Gentleness, Tenderness

This isn’t about my mother … this isn’t about harshness. Freud’s paper on Negation, one of the many reasons I find my jaw dropping when otherwise lucid individuals dismiss him as they would something found at the back of their fridge, suggests that my passion for gentleness and tenderness might have a strong connection to the lasting effects of my father’s ugly behaviour. Every time I find myself swooning at something like Laurie Anderson and Lou Reed’s pact to be tender (their decision not let themselves be frightened of anybody has a similar effect, but the best thing is her film with her dog playing piano) I’m in some way reminded that the brute Polish force of Dad won’t ever depart from these shores.

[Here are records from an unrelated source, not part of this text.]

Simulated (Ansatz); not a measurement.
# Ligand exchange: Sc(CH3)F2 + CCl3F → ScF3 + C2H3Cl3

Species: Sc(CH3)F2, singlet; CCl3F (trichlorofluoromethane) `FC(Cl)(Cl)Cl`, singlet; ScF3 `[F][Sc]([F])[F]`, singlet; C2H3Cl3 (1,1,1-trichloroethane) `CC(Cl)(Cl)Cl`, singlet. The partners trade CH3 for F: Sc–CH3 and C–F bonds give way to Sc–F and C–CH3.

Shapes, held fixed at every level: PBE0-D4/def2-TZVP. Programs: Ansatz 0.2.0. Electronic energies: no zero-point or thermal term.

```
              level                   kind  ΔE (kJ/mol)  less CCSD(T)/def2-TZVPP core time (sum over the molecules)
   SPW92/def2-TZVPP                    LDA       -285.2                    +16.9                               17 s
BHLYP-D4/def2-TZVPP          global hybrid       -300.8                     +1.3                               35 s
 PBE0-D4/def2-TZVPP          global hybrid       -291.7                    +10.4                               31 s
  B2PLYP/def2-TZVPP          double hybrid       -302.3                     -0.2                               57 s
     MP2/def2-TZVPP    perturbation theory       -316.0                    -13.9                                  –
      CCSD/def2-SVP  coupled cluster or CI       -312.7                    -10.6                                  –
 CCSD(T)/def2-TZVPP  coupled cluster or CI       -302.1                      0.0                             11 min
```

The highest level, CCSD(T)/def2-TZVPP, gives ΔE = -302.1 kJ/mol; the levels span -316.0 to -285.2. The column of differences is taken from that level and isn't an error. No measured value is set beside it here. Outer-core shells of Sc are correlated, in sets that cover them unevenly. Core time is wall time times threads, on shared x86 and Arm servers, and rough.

        I can throw my weight around, too, of course. I’m six foot two, although I think I may have shrunk a bit in the last ten years, and without my spectacles used to have no bother attracting the kinds of looks a lot of intellectual men reserve for bouncers. Once upon a time I used to open the bowling for a cricket team who called me The Shev. So perhaps there’s a security in my softer ways that I’m grateful for. I’m not averse to brute force, and have had fun with it, I just find that forcing other people to duck and dive, or scatter (I was a pretty poor batsman but on occasion I could blitz a rapid fifty) never really gets things started away from a playing field. I never liked being shouted at and can’t take someone seriously if they’re barking and we aren’t under attack.
        Force needs to be channelled and loved. If you know your inner brute be tender towards her or him, as if you might make friends with a lion, had you no other choice. Tame it with force, without love, and you’re a coward. The brute will always want to bite. Love it and it might still bite you (after all it’s a lion), but at least you’re doing your best to recognise it for what it is. Beautiful beasts: which reminds me …
        
If we bring ourselves together, me and my inner brute, so we’re as much one as we can be, I think that begins to work.